Advocates ask for proper burial sites for bodies found in Sugar Land

Everyone in southeast Texas knows what Sugar Land is known for, but historian Reginald Moore says not too many people know which hands built the fields of sugar into what they are today.

“I say Sugar Land has a dirty little secret and it’s not sweet,” says Moore.

He says the construction site is also known as Old Imperial Central Cemetery. A few months back after starting construction, Fort Bend ISD officials say they found what appeared to be grave sites.

Superintendent Dr. Charles Dupre sent us a statement saying, “We are appreciative of the Texas Historical Commission’s guidance during this process, and we hope to begin further analysis soon to ensure that we are properly honoring the deceased and identifying an appropriate location for reinterment."

FBISD and about 10 to 12 archeologists have been working since June. So far 95 burial sites have been discovered and 48 bodies have been exhumed. They are said to be between 14 and 70 years of age, and all but one are men.

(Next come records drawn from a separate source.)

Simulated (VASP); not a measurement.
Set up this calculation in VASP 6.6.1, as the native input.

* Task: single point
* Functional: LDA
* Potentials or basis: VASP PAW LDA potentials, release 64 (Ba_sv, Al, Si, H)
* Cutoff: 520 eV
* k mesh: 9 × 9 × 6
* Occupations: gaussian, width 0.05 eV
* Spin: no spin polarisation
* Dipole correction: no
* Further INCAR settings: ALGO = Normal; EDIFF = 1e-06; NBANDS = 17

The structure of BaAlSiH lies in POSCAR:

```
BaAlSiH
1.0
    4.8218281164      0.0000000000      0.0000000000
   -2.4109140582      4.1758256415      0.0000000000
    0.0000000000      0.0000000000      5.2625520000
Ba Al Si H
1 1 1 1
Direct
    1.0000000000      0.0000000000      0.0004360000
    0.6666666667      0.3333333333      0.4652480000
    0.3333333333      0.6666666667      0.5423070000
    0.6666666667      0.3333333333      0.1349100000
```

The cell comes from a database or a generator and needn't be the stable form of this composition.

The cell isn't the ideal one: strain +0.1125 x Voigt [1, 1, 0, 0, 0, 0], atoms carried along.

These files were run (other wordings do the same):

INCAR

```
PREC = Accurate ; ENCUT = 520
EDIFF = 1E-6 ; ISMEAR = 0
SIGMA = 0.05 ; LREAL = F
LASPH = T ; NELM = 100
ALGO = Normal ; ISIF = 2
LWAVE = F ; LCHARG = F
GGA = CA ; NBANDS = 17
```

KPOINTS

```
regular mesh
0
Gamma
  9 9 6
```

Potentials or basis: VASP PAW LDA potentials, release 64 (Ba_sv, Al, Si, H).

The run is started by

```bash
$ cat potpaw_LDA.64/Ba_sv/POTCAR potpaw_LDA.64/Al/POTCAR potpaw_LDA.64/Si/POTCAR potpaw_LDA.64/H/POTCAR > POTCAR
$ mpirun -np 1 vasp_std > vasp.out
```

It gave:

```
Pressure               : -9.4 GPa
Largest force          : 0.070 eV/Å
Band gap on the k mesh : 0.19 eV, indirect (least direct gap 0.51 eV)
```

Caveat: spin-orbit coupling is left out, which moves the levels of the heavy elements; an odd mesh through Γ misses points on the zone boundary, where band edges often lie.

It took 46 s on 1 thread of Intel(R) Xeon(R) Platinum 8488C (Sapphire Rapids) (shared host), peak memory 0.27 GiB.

The burials are believed to be from 1878 to 1910 and that those people may have been part of a convict leasing program, where officials say the state lease out prisoners to work the sugar fields. Before that, Moore says slaves were used to man the fields.

Kofi Taharka, the national chairman for the National Black United Front, says, “Those remains have to be treated with the upmost respect and again though, think about the labor. Think about the millions or billions that Imperial Sugar Company has made through free labor through enslavement and the convict leader system."

“I think they should be properly memorialized, properly buried and a museum put up with some type of restitution, reconciliation and reparation,” says Moore.